I thought about it and it dawned on me perhaps an elegant solution to avoid pivot turns is to detect acute turning angles in the waypoints and automatically insert alternate reversing commands. The attached plugin does just this.
It should work with any mowing pattern too. As a precaution it adds a DO_SET_REVERSE = 0 at the beginning and end of the mission to make sure the mower is traveling forward at the start and end.
I’ve only had a chance to run it through the simulator but so far it seems to work pretty well. Give it a try and let me know how it works for you. I think it can be a powerful tool for mowing ops.
To use: download into your plugins directory, rename to reverser.cs and start mission planner. You will have a new right click menu item in the planner. Right click and select Reverse and it will insert the reversing commands. You can do it repeatedly as it replaces any previous reversing commands with new ones.
You assume all risk using this!
I have since added one small improvement which is the ability to remove the reversing commands. Attached is the updated plugin code. reverser.txt (5.8 KB)
Interesting, that’s not my experience. I just put the .cs file in the C:\Program Files (x86)\Mission Planner\plugins folder and MP picks it up, compiles and adds to the plugins listing (Ctrl + P).
Here is the response. It went from 155 lines to 115. Unsurprisingly it didn’t work as it removed a needed library, this I fixed. However many of the simplifications were definite improvements.
using System;
using System.Linq;
using System.Windows.Forms;
using MissionPlanner;
using MissionPlanner.Controls;
using MissionPlanner.Utilities;
namespace Shortcuts
{
public class Plugin : MissionPlanner.Plugin.Plugin
{
ToolStripMenuItem reverserMenu;
MyDataGridView commands;
public override string Name => "Waypoint Reverser Plugin";
public override string Version => "0.11";
public override string Author => "John Harlow";
public override bool Init() => true;
public override bool Loaded()
{
reverserMenu = new ToolStripMenuItem("Reverser");
reverserMenu.DropDownItems.Add("Add Reversing commands", null, AddReversingCommands);
reverserMenu.DropDownItems.Add("Remove Reversing commands", null, RemoveReversingCommands);
Host.FPMenuMap.Items.Insert(0, reverserMenu);
commands = Host.MainForm.FlightPlanner.Controls.Find("Commands", true)

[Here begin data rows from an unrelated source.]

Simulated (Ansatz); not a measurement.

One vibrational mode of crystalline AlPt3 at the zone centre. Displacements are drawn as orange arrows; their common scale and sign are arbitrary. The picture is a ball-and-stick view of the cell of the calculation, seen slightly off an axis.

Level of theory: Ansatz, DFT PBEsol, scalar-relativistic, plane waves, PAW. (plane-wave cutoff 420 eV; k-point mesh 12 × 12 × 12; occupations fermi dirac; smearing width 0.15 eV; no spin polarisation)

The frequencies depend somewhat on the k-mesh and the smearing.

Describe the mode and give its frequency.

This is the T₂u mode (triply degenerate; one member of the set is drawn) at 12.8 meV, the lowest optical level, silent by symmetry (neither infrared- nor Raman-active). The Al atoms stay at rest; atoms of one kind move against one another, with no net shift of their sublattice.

.FirstOrDefault() as MyDataGridView;
return true;
}
public override bool Loop() => true;
public override bool Exit() => true;
void AddReversingCommands(object sender, EventArgs e)
{
RemoveReversingCommands(sender, e);
// Insert initial reverse command
InsertReverseCommand(0, 0);
DataGridViewRow prev2 = null, prev1 = null;
bool reverseDir = true;
for (int i = 1; i < commands.Rows.Count; i++)
{
var row = commands.Rows[i];
if (IsWaypoint(row))
{
if (prev2 != null && prev1 != null)
{
double ang = GetAngleBetween(prev2, prev1, row);
if (ang > 90)
{
InsertReverseCommand(i, reverseDir ? 1 : 0);
reverseDir = !reverseDir;
i++;
}
}
prev2 = prev1;
prev1 = row;
}
}
InsertReverseCommand(commands.Rows.Count, 0);
Host.MainForm.FlightPlanner.writeKML();
}
void RemoveReversingCommands(object sender, EventArgs e)
{
for (int i = 0; i < commands.Rows.Count; i++)
{
if (IsReverseCommand(commands.Rows[i]))
{
commands.Rows.RemoveAt(i);
i--;
}
}
Host.MainForm.FlightPlanner.writeKML();
}
bool IsWaypoint(DataGridViewRow row) =>
row.Cells[0].Value?.ToString() == MAVLink.MAV_CMD.WAYPOINT.ToString();
bool IsReverseCommand(DataGridViewRow row) =>
row.Cells[0].Value?.ToString() == MAVLink.MAV_CMD.DO_SET_REVERSE.ToString();
void InsertReverseCommand(int index, int value)
{
var cmd = new DataGridViewRow();
cmd.CreateCells(commands);
cmd.Cells[0].Value = MAVLink.MAV_CMD.DO_SET_REVERSE.ToString();
cmd.Cells[1].Value = value;
commands.Rows.Insert(index, cmd);
}
double GetAngleBetween(DataGridViewRow a, DataGridViewRow b, DataGridViewRow c)
{
double lat1 = double.Parse(a.Cells[5].Value.ToString());
double lon1 = double.Parse(a.Cells[6].Value.ToString());
var p1 = new PointLatLngAlt(lat1, lon1, 0, null);
double lat2 = double.Parse(b.Cells[5].Value.ToString());
double lon2 = double.Parse(b.Cells[6].Value.ToString());
var p2 = new PointLatLngAlt(lat2, lon2, 0, null);
double lat3 = double.Parse(c.Cells[5].Value.ToString());
double lon3 = double.Parse(c.Cells[6].Value.ToString());
var p3 = new PointLatLngAlt(lat3, lon3, 0, null);
double bearing = p1.GetBearing(p2);
return Math.Abs(p2.GetAngle(p3, bearing));
}
}
}
Finally had a chance to test it on the mower. Not bad for a first go.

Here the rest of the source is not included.